The New York Times sent veteran Supreme Court reporter Linda Greenhouse into retirement in grand style on Sunday, turning over to her the front page of the Week in Review for "2,691 Decisions," a title marking the number of court cases she had covered during her tenure.
Unmentioned were her off-the-clock denunciations of conservatives, such as her infamous speech at Harvard in June 2006 when she tore into the Bush administration. What was included: Her clear belief that the world is a better place with Anthony Kennedy on the Court and Robert Bork not.
First, some of what Greenhouse told Harvard students in 2006:
...our government had turned its energy and attention away from upholding the rule of law and toward creating law-free zones at Guantanamo Bay, Abu Ghraib, Haditha, and other places around the world. And let's not forget the sustained assault on women's reproductive freedom and the hijacking of public policy by religious fundamentalism."
Seven of the eight Marines charged with crimes related to the so-called massacre at Haditha have had their charges dropped, making Greenhouse's reckless charge officially false. Later in that same speech, Greenhouse hinted at what she might do upon retiring from the Supreme Court beat -- parrot liberal talking points on illegal immigration.
I suppose that if I had to boil down my side of the argument with my mother to one thought, it would be that in my lifetime, I have seen the fences around nearly all these definitions lowered, with a corresponding increase in the opportunities to make and maintain connections across barriers that not so long ago were nearly impermeable. As I look toward the next chapter in my life, I feel a growing sense of obligation to reach across the absurd literal fence that some of our policy makers want to build on the Mexican border and to do what I can to help those whose only offense is to want to improve their lives.

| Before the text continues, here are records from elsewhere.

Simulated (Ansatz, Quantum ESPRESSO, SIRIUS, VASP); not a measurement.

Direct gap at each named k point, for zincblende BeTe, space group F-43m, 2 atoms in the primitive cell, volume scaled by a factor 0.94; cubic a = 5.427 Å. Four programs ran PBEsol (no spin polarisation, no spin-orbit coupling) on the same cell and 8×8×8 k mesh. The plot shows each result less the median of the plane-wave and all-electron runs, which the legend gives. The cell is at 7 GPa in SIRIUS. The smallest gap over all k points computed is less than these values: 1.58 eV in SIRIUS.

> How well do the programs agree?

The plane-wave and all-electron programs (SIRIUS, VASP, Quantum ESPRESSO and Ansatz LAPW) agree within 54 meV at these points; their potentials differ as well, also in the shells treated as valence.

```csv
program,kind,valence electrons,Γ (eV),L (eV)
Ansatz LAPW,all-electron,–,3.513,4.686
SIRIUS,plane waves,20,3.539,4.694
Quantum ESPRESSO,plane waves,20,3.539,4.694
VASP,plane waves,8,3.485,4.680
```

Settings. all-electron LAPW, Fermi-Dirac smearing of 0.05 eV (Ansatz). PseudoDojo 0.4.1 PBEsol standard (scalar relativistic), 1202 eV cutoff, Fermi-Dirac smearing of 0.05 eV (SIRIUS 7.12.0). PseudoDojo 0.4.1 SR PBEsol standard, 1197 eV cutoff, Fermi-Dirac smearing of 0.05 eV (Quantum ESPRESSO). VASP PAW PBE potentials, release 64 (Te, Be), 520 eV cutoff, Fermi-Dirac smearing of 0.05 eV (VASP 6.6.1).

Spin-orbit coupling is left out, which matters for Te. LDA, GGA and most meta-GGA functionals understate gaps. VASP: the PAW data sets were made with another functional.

In Greenhouse's long valedictory article on Sunday, she spoke of how excited she was to hear of President Reagan's nomination of the first woman to the Supreme Court, Sandra Day O'Connor: "I was thrilled in a way I would never have predicted." So caught up was Greenhouse in the idea of a female Justice, she actually spoke to O'Connor in dreams.
Greenhouse rounded off her reflections with the 1987 harbinger of today's brutal court fights -- the left's assault on Reagan's Supreme Court nominee Robert Bork. Of course, Greenhouse doesn't see it that way -- her criticism of Ted Kennedy's disgraceful smearing of Bork was mild and implicit:
President Reagan nominated Robert Bork, a well-known conservative, to the "swing" seat on the court being vacated by Justice Lewis F. Powell Jr. I knew Bob Bork. He had been a professor of mine at Yale, an urbane and witty man who bore little resemblance to the instant portrait painted by his opponents. ("In Robert Bork's America," Senator Edward M. Kennedy famously said in response to the nomination, "there is no room at the inn for blacks and no place in the Constitution for women, and in our America there should be no seat on the Supreme Court for Robert Bork.") The day he was nominated, I left a message on his home answering machine. "Congratulations, and keep your sense of humor," I said. "I think you'll need it."
His sense of humor failed him. As the hearings went on, he became testy and abrupt. When he said that serving on the court would be an "intellectual feast," he was simply being honest. It would have been more politic, but less candid, to claim that he was motivated by a desire to serve the cause of justice. He and his supporters emerged from defeat filled with bitterness, persuaded that he had been dealt an unfair hand.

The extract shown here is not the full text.